"There is still a strong sense of managing risk," she said in a written report.
The LTV is the value of the loan expressed as a percentage of the value of the vehicle.
In the second quarter, the average LTV for new vehicles was about 110 percent, down from about 116 percent a year earlier, she said.
The average LTV on used-vehicle loans was virtually flat at about 127 percent, up less than one percentage point from 126 percent a year earlier.
The higher the LTV, the smaller the down payment required. Customers can also use the higher amount to pay off negative equity on their trade-in. A higher LTV also allows dealerships to add the cost of add-ons like extended-service contracts to the same finance contract as the vehicle, an important selling point. A lower LTV is the opposite.
By most other standards, auto loans were easier to get in the second quarter, according to Experian Automotive.
- The average amount financed for new vehicles was $25,714 in the second quarter, up $474 or 1.9 percent from a year ago, the credit bureau said. For used vehicles, the average amount financed was $17,433, up $370 or 2.2 percent.

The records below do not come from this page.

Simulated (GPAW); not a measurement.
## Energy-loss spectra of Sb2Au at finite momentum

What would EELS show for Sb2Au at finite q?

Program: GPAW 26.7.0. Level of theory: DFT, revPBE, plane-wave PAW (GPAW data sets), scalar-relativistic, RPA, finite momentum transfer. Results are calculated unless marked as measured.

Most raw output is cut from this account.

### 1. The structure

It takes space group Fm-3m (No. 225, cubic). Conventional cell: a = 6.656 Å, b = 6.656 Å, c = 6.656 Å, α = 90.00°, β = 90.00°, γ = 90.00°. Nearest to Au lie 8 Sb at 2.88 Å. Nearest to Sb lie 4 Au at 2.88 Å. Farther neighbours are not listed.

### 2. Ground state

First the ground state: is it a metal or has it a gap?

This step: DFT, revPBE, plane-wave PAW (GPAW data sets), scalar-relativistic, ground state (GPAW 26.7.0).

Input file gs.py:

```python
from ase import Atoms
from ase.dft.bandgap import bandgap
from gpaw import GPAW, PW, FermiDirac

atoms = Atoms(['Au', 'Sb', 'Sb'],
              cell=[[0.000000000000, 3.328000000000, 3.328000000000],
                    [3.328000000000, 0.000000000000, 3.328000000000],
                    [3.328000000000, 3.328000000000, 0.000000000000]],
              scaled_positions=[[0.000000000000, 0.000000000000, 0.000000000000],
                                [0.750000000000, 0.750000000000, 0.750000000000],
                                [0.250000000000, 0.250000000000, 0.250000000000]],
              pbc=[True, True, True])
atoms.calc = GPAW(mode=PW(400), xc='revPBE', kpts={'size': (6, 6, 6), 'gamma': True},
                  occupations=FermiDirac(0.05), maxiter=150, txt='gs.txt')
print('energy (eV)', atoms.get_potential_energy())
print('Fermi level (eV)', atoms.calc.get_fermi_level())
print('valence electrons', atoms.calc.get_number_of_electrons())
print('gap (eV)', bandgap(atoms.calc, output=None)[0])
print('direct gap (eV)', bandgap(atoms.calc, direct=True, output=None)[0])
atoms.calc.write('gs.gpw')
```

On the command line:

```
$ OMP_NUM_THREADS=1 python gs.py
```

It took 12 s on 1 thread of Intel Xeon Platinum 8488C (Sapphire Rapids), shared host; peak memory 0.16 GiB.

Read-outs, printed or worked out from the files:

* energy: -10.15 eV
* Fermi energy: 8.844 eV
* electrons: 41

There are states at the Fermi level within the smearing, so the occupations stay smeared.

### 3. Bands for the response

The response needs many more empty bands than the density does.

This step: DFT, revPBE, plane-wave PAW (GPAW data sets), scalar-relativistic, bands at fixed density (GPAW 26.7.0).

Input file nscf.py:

- The average credit score for new-vehicle loans was 753, down from 763 a year earlier. Experian considers the prime-risk category to be a credit score of 680 or above, using Experian's Scorex Plus scale. The average credit score for used-vehicle loans was 662, down from 671 a year earlier.
- The average interest rate on new-vehicle loans was about 4.6 percent, down from 4.8 percent a year earlier. The average rate for used-vehicle loans increased a fraction of a percentage point to about 9 percent, but Experian Automotive said rates were down for most used-vehicle loans. "Deep subprime" customers, with credit scores below 550, were the exception.
- Subprime loans accounted for about 44 percent of the auto loans made in the second quarter, up from about 41 percent a year ago.
"Because the overall lending environment has improved, lenders are making loans available to a wider range of customers. This is good for manufacturers and dealers, as it allows them to sell more vehicles," Zabritski said. "However, the lower loan-to-value ratios show that lenders are not willing to throw caution to the winds."